Mike Pompeo
Mike PompeoREUTERS/Brian Snyder

Former US Secretary of State Mike Pompeo said on Wednesday that it could be “impossible” to establish a Saudi Arabia-Israel peace deal if a prerequisite is a Palestinian state.

Speaking to The Jerusalem Post, Pompeo said that “it is impossible to image a two-state solution with the current Palestinian leadership who is underwriting terrorism, taking money from Iran, paying citizens to kill Israelis.”

“It is very difficult to imagine how one would strike a deal with the very leaders that have rejected every reasonable offer with which they have been presented,” he added.

Pompeo said that every American President would support a normalization agreement – Democratic or Republican, adding it is in America’s interest to have security relations between the United States and Saudi Arabia and between Israel and Saudi Arabia.

At the same time, he said peace would “be more easily attainable with a Republican president, meaning one that understands the greatest threat to peace in the region is Iran.”

“When we isolate Iran, the region becomes more peaceful and prosperous,” Pompeo told JPost.

His comments come as efforts to normalize ties between Israel and Saudi Arabia continue.

The deal is widely expected to include Israeli concessions towards the PA. US Secretary of State Antony Blinken recently said that the Palestinian Arab issue will be part of a normalization agreement.

As part of the process, The Wall Street Journal reported that Saudi Arabia is offering to resume financial support to the Palestinian Authority which it had frozen in 2021.

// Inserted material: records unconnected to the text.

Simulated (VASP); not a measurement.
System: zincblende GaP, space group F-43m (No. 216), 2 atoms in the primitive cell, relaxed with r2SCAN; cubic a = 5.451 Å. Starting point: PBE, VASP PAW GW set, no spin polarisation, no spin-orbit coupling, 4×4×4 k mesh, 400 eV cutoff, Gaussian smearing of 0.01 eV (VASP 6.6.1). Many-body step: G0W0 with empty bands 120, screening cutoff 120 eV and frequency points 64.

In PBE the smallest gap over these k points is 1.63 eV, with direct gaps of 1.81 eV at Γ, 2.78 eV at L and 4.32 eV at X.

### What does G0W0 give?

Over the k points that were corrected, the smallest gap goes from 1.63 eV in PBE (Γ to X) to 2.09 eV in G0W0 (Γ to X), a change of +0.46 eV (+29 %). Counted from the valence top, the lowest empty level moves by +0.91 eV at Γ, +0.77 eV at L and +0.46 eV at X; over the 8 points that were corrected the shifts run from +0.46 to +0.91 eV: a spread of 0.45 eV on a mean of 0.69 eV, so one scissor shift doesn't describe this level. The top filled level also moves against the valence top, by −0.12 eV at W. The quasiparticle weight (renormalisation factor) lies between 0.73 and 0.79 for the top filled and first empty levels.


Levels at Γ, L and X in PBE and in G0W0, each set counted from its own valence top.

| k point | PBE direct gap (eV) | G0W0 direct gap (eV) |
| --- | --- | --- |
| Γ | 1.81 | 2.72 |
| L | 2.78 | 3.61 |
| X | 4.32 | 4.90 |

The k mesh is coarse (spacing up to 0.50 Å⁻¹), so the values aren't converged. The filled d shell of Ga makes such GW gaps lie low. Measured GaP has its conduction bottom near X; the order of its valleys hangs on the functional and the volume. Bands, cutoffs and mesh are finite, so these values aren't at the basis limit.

Saudi officials have repeatedly stated that normalization with Israel is conditioned on the establishment of a Palestinian state.

On Tuesday, the Saudi envoy to the Palestinian Authority (PA) visited Ramallah for the first time and presented his credentials to PA chairman Mahmoud Abbas.

During the visit, the envoy, Nayef al-Sudairi, stated that Saudi Arabia "is working towards establishing a Palestinian state with East Jerusalem as its capital".